It is not intended as the public documentation for library users!
While we try to take care that the primary documentation also shared on <https://docs.rs/reedline> stays current with the behavior of the implementation and is doctested accordingly.
The internal documents may get out of sync more easily and require good will by contributors to stay up to date if systems are refactored.
## Design requirements
Reedline is currently developed as the bundled line editor for [nushell](https://github.com/nushell/nushell) but tries to remain agnostic of the actual language implementation so it can easily be used for other projects.
As the feedback loop for nushell project contributors is typically the shortest, we might implicitly favour optimizations or changes driven by nushell's requirements.
### Core requirements
With general functionality:
- Support terminals on all major platforms: Windows, macOS, Linux
- Support a variety of terminal emulators: e.g. Terminal.app on macOS, iterm2, Windows terminal, gnome-terminal (and those using its vte backend), xterm derivatives, alacritty, kitty, wezterm, and a bunch more
- Be usable despite the fact that the different platforms and terminal emulators might have restricted support for certain functionalities (core ANSI terminal support or extensions to that) or have some key events mapped to core system functions.
- Have integrations for syntax highlighting, tab completions etc. that are implemented by the using programming language/environment to provide modern comforts.
- have configurable prompts, a history, and some other goodies
- Make the keybindings configurable to some extent
- Support sufficient configuration to allow customization
- Be aware of unicode characters and display them as good as the terminal can. (Currently we only have thought of left to right text flow!)
## Goals
- don't `panic!`: as a library we should strive towards a behavior where any panic should reflect a serious bug on our side and errors that result from the reality of a system are reflected as useful result types.
- the most important thing to keep correct: Have consistent display of the currently entered line. The displayed and submitted version should not deviate!
- be a nice citizen: Don't cause display artifacts on the current screen, avoid overwriting previous output and if possible maintain consistent display in the scroll-back buffer. Hard to reach goal: handle resizes of the terminal window gracefully.
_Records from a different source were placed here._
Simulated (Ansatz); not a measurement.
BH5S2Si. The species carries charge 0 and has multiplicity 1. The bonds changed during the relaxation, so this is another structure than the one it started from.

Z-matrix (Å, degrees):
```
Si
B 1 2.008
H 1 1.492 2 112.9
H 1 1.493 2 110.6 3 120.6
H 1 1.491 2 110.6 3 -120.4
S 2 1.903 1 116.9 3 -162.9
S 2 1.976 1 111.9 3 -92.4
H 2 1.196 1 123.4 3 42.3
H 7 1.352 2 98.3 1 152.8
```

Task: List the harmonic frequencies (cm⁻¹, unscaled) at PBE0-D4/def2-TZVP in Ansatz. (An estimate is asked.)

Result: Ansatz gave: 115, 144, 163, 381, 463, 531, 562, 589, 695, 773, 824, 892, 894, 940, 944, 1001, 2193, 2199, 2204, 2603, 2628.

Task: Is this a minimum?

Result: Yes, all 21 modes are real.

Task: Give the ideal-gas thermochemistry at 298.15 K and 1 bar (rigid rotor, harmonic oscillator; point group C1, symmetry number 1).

- Our defaults should not be surprising, only pleasantly surprising
## Non-goals
- General terminal input functionality beyond the use as a programming language REPL or general command box: (for example not as a password prompt or a prompt that only accepts entries in a certain format e.g. number or date input box)
- maximizing the compatibility/similarity with an existing (line) editor at the cost of flexibility to support workflows from other editors.
- be a standalone text editor
- be useful outside of rust as a shared library with a maintained ABI
## Technical background
- [ANSI terminal](https://en.wikipedia.org/wiki/ANSI_escape_code): standardized protocol to have control and styling sequences "in-band" with the text. That means on Unix systems most of the terminal control is written to the same buffer as the output and special input events are also encoded with the content that represents user input. The core of this has been standardized many moons ago <https://www.ecma-international.org/publications-and-standards/standards/ecma-48/> but has been extended with additional control sequences by various physical terminals (like the [VT-series of terminals](https://vt100.net/docs/vt510-rm/contents.html), some of it accepted spec) and also by terminal emulators (like [xterm](https://invisible-island.net/xterm/xterm.html)).
- In a regular mode the terminal will display user typed input, to respond to it we enable something called raw mode (changing some settings depending on the platform) to listen to the events and handle them ourselves
- Some control is directly handled by the pure ASCII characters (they contain 32 control sequences in the lowest bit values), this has some implications: in raw mode `\n` or `LF` will only move a line down not as expected on unix also return to the beginning of the next line, thus you have to send like on windows `\r\n` `CRLF` for drawing operations with enabled raw mode. Also some keybindings with `Ctrl` are unusable as `CTRL-<key>` can be encoded in shifted bits for some characters like `tab`
- On Windows NT the terminal configuration is managed primarily out of band with calls to Windows functions using a handle to the terminal. Details on that can be found [here](https://docs.microsoft.com/en-us/windows/console/) but we luckily can abstract most of that with `crossterm`.
## Current design decisions
- To handle sending styling commands and receiving events we currently use the excellent [crossterm crate](https://github.com/crossterm-rs/crossterm). It not only encodes a variety of ANSI sequences for styling or terminal setup but also hooks into Windows APIs for the non ANSI compliant functions of the Windows terminal.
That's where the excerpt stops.